The RSC are in assured form in a classic Restoration farce

SIR JOHN Vanbrugh is reputed to have started writing The Provoked Wife when imprisoned as a suspected British spy in the Bastille.

Back in London he finished it years later, after the 1696 success of his debut play The Relapse. That non-linear track record had no effect on his shaping of this archetypical Restoration comedy of manners, in which young men about town hunt down equally willing young women in witty sex games.

The accompanying paraphernalia of masked disguises and cuckolding of gulled husbands reflects the manners and morals of an elite strand of a London society entertained by theatrical images of itself.
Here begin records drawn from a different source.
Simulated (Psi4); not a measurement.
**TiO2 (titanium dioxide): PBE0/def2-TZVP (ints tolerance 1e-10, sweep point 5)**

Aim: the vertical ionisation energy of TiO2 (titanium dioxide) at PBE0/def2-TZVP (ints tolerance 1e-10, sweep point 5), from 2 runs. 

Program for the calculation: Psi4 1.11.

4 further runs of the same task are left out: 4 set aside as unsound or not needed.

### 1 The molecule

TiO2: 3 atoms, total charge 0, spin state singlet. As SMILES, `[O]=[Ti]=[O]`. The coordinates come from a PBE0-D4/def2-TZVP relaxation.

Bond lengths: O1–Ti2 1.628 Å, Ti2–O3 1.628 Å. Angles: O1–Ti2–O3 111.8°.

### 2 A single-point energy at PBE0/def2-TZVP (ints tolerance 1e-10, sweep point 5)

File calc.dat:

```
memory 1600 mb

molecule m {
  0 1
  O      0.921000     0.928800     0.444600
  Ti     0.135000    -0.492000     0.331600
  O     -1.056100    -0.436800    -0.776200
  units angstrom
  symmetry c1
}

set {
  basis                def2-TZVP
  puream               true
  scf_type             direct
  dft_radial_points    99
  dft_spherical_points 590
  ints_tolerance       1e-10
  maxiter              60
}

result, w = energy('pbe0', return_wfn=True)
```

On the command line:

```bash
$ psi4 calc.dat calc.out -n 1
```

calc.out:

Vanbrugh’s dialogue might not have the epigrammatic sharpness of earlier writers like William Congreve, yet it compensates with a virile naturalistic language that underpins lively plotting, in which thinly disguised seriousness is masked by farcical interludes.

Sir John Brute, sick of “the cloying sauce of matrimony,” hates his long-suffering wife, who is understandably tempted by the attentions of her admirer Constant (Rufus Hound). There is a parallel coupling of his friend, the would-be misogynistic Heartfree (John Hodgkinson) and Lady Brute’s niece Belinda (Natalie Dew), with the action enlivened by Caroline Quentin’s comic butt, the overweeningly pretentious Lady Fancyfull.

The play has always been popular with actors, who appreciate its meaty roles, and audiences who enjoy their entanglements and the high farce when Sir John, out on a drunken spree and dressed in his wife’s gown, is arrested by the watch. He proceeds to regale the magistrate with a hilarious description of the self-indulgent daily life of a lady of quality.

Phillip Breen’s production is served by a strong, experienced RSC cast, with Jonathan Slinger as Sir John and Alexandra Gilbreath as his lady conveying more than a hint of the unhappiness underlying the comic surface of this conventional Restoration treatment of a loveless marriage.

The frequency of modern revivals of Restoration comedy has often reflected the mood of contemporary society and Mark Bailey’s period setting and costumes, along with Paddy Cuneen’s jaunty woodwind score, support what’s a worthy revival.

It provides some welcome relief from the tensions of the day.